The business of politics

Kurt Summers in Chicago
Since taking office in 2014, Kurt Summers, BSBA '00. has transformed Chicago's treasury office. Courtesy photo

As treasurer of the third-largest city in the U.S., Kurt Summers, BSBA ’00, has a $7 billion investment portfolio under his charge, and he represents nearly 3 million people. He says he is driven to bring change to Chicago, specifically to traditionally underserved neighborhoods in the city.

“You have to always remember your ‘why,’ and you have to stay true to that,” Summers says. “My ‘why’ might be that 7-year-old kid on the South Side of Chicago who wants to know why his neighborhood looks different from other neighborhoods — or why his folks have to deal with poverty and violence and economic inequality — and I want to answer the ‘why’ for that kid.”

Summers, who was appointed in 2014 by Mayor Rahm ­Emanuel and won his first full term the following year, has ­entirely revamped the way his office is viewed. And he has more than doubled the revenue the city has created out of the ­treasurer’s office in the past.

In 2017, he launched the Chicago Community Catalyst Fund — a community-focused investment effort that will expand access to capital in Chicago’s low- and moderate-income neighborhoods with $100 million in seed funding from the city, leveraged for an additional $200-$300 million in ­private-sector dollars.
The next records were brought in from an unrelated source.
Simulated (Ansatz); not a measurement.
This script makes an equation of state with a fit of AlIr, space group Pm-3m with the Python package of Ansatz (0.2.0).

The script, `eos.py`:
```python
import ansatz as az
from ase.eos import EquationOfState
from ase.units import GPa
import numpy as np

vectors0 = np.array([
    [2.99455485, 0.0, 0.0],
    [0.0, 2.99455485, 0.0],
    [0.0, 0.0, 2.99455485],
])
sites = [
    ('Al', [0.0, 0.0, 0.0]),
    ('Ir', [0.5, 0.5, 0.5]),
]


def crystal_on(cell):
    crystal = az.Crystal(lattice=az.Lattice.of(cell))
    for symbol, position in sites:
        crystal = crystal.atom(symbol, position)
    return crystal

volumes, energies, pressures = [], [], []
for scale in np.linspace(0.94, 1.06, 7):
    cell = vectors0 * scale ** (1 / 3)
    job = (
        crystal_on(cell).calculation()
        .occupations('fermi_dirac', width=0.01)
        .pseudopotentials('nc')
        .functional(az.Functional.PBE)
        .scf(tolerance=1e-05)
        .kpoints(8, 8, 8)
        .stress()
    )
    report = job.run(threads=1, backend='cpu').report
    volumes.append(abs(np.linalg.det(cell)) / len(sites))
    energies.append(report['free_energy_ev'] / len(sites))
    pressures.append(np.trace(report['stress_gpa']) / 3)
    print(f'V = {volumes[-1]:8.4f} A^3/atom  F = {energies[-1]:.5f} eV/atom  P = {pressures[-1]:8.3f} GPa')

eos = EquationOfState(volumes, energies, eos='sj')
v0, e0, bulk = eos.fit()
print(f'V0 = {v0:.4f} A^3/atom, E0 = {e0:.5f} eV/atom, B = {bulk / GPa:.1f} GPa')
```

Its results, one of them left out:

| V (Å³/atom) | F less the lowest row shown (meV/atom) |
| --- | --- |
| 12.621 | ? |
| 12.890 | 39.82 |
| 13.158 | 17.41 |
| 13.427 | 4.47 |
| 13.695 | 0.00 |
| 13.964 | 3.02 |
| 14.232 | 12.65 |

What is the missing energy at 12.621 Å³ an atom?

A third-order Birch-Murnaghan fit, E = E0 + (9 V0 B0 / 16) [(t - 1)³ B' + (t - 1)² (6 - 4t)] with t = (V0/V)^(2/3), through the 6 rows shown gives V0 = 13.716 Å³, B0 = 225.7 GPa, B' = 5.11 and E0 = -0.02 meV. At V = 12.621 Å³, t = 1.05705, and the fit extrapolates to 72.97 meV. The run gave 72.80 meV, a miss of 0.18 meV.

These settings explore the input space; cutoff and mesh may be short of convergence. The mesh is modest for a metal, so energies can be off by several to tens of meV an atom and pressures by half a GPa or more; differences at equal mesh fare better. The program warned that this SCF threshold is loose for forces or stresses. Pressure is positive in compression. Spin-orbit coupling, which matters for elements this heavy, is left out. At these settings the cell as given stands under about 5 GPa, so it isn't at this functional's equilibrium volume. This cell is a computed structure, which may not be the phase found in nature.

A little over six months later, Summers announced his plans to put all of Chicago’s investments through an environmental, social and governance screening process to ensure that the investments are sustainable and ethical; Chicago is the largest city in the country to take this step.

Plus, under Summers’ leadership, Chicago hopes to become the largest city to both be a signatory of the United Nations Principles for Responsible Investment and have a carbon-­neutral portfolio by 2020.

“I think we’ve changed this office from being a sleepy little investment office on the first floor of City Hall to saying, ‘Look, we have a large pool of capital that traditionally hasn’t been leveraged in ways to help drive investment in neighborhoods, to help drive public policy, to help drive and leverage outside interest in areas that have struggled from disinvestment for decades,’” Summers says. “We’re now doing that with this ­platform — with this portfolio — and we’re asking ­questions about where our investments go.”

While at WashU, Summers, a finance and international ­business double-major, never imagined he’d end up in ­politics. But Patrick Moreton, senior associate dean for graduate programs in Olin Business School, who taught Summers in a competitive-strategy course, is not surprised by Summers’ career.

“Kurt had that kind of outgoing personality, and he was a ­really, really good relationship-builder — he had a ­natural grace at it,” says Moreton, whose class had a big impact on ­Summers. “He did a good job of connecting to the business world as well as to community service and keeping both on the same plane, so that they weren’t opposites or somehow unrelated.”

After graduating, Summers continued bringing business and community service together. He worked for a global ­management consulting firm before receiving the Dunn ­Fellowship to work as an aide to the Illinois governor’s chief of staff. He went on to earn his MBA from Harvard Business School in 2005 and later served as chief of staff to the Cook County board president and trustee of the $9 ­billion Cook County ­pension fund. In 2009, Summers also served as chief of staff for Chicago 2016, the city’s bid for the 2016 ­Summer Olympic Games. Before becoming city treasurer, he was senior vice ­president at Grosvenor Capital Management, where he ­oversaw the investment of more than $2 billion in minority- and women-owned firms.

When Summers looks back over his career, he credits WashU “tremendously” for cultivating his love of finance and his desire to be engaged in the broader society.

“On a campus like WashU’s, you interact with all kinds of people. You learn different perspectives, and you learn that the world’s very big,” Summers says. “That’s a great lifelong lesson that I am thankful for learning at WashU.”